MaxObjectiveEvaluations of 30 reached.
Total function evaluations: 30
Total elapsed time: 167.792 seconds.
Total objective function evaluation time: 62.3667

Best observed feasible point:
     sigma      box  
    _______    ______

    0.30554    8.9017

Observed objective function value = 0.075
Estimated objective function value = 0.075
Function evaluation time = 0.47737

Best estimated feasible point (according to models):
     sigma      box  
    _______    ______

    0.32869    18.076

Estimated objective function value = 0.075
Estimated function evaluation time = 0.35298


results = 

  BayesianOptimization with properties:

                      ObjectiveFcn: [function_handle]
              VariableDescriptions: [1x2 optimizableVariable]
                           Options: [1x1 struct]
                      MinObjective: 0.0750
                   XAtMinObjective: [1x2 table]
             MinEstimatedObjective: 0.0750
          XAtMinEstimatedObjective: [1x2 table]
           NumObjectiveEvaluations: 30
                  TotalElapsedTime: 167.7920
                         NextPoint: [1x2 table]
                            XTrace: [30x2 table]
                    ObjectiveTrace: [30x1 double]
                  ConstraintsTrace: []
                     UserDataTrace: {30x1 cell}
      ObjectiveEvaluationTimeTrace: [30x1 double]
                IterationTimeTrace: [30x1 double]
                        ErrorTrace: [30x1 double]
                  FeasibilityTrace: [30x1 logical]
       FeasibilityProbabilityTrace: [30x1 double]
               IndexOfMinimumTrace: [30x1 double]
             ObjectiveMinimumTrace: [30x1 double]
    EstimatedObjectiveMinimumTrace: [30x1 double]

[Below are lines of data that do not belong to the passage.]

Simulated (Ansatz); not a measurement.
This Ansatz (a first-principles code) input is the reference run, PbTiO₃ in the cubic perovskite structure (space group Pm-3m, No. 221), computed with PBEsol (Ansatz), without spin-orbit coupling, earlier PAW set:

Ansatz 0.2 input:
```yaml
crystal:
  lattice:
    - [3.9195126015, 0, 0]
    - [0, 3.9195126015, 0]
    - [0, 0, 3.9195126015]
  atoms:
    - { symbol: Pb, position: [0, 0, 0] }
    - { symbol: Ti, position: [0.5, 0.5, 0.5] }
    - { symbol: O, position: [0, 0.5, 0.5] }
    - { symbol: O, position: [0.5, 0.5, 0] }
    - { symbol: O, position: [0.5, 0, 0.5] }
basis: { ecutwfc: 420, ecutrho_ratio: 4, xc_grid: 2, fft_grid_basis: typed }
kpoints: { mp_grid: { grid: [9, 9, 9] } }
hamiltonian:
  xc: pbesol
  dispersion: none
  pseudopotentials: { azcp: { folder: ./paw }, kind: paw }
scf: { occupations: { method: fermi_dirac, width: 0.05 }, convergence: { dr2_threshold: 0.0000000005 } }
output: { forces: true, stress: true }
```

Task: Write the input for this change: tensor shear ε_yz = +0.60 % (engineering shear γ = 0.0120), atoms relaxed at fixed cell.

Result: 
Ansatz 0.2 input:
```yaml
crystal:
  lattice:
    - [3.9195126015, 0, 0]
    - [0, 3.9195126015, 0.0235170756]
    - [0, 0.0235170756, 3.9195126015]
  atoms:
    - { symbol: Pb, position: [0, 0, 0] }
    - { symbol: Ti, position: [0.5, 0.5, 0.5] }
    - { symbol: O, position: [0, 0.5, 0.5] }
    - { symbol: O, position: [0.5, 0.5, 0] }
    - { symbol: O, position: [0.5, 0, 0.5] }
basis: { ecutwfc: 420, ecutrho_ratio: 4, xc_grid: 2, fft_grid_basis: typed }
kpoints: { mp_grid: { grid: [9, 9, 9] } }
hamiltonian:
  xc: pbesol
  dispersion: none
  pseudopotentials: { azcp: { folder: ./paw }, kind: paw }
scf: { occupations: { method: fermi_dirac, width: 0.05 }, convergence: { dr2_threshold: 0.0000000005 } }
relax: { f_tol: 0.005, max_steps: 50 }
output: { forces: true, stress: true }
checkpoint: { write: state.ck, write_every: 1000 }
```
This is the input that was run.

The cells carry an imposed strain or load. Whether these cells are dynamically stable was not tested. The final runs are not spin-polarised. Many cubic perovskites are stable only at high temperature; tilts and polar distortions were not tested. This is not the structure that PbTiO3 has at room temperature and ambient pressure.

Use the results to train a new, optimized SVM classifier.

z(1) = results.XAtMinObjective.sigma;
z(2) = results.XAtMinObjective.box;
SVMModel = fitcsvm(cdata,grp,'KernelFunction','rbf',...
    'KernelScale',z(1),'BoxConstraint',z(2));

Plot the classification boundaries. To visualize the support vector classifier, predict scores over a grid.

d = 0.02;
[x1Grid,x2Grid] = meshgrid(min(cdata(:,1)):d:max(cdata(:,1)),...
    min(cdata(:,2)):d:max(cdata(:,2)));
xGrid = [x1Grid(:),x2Grid(:)];
[~,scores] = predict(SVMModel,xGrid);

h = nan(3,1); % Preallocation
figure;
h(1:2) = gscatter(cdata(:,1),cdata(:,2),grp,'rg','+*');
hold on
h(3) = plot(cdata(SVMModel.IsSupportVector,1),...
    cdata(SVMModel.IsSupportVector,2),'ko');
contour(x1Grid,x2Grid,reshape(scores(:,2),size(x1Grid)),[0 0],'k');
legend(h,{'-1','+1','Support Vectors'},'Location','Southeast');
axis equal
hold off

Evaluate Accuracy on New Data

Generate and classify some new data points.

grnobj = gmdistribution(grnpop,.2*eye(2));
redobj = gmdistribution(redpop,.2*eye(2));

newData = random(grnobj,10);
newData = [newData;random(redobj,10)];
grpData = ones(20,1);
grpData(11:20) = -1; % red = -1

v = predict(SVMModel,newData);

g = nan(7,1);
figure;
h(1:2) = gscatter(cdata(:,1),cdata(:,2),grp,'rg','+*');
hold on
h(3:4) = gscatter(newData(:,1),newData(:,2),v,'mc','**');
h(5) = plot(cdata(SVMModel.IsSupportVector,1),...
    cdata(SVMModel.IsSupportVector,2),'ko');
contour(x1Grid,x2Grid,reshape(scores(:,2),size(x1Grid)),[0 0],'k');
legend(h(1:5),{'-1 (training)','+1 (training)','-1 (classified)',...
    '+1 (classified)','Support Vectors'},'Location','Southeast');
axis equal
hold off

See which new data points are correctly classified. Circle the correctly classified points in red, and the incorrectly classified points in black.

mydiff = (v == grpData); % Classified correctly
figure;
h(1:2) = gscatter(cdata(:,1),cdata(:,2),grp,'rg','+*');
hold on
h(3:4) = gscatter(newData(:,1),newData(:,2),v,'mc','**');
h(5) = plot(cdata(SVMModel.IsSupportVector,1),...
    cdata(SVMModel.IsSupportVector,2),'ko');
contour(x1Grid,x2Grid,reshape(scores(:,2),size(x1Grid)),[0 0],'k');

for ii = mydiff % Plot red squares around correct pts
    h(6) = plot(newData(ii,1),newData(ii,2),'rs','MarkerSize',12);
end

for ii = not(mydiff) % Plot black squares around incorrect pts
    h(7) = plot(newData(ii,1),newData(ii,2),'ks','MarkerSize',12);
end
legend(h,{'-1 (training)','+1 (training)','-1 (classified)',...
    '+1 (classified)','Support Vectors','Correctly Classified',...
    'Misclassified'},'Location','Southeast');
hold off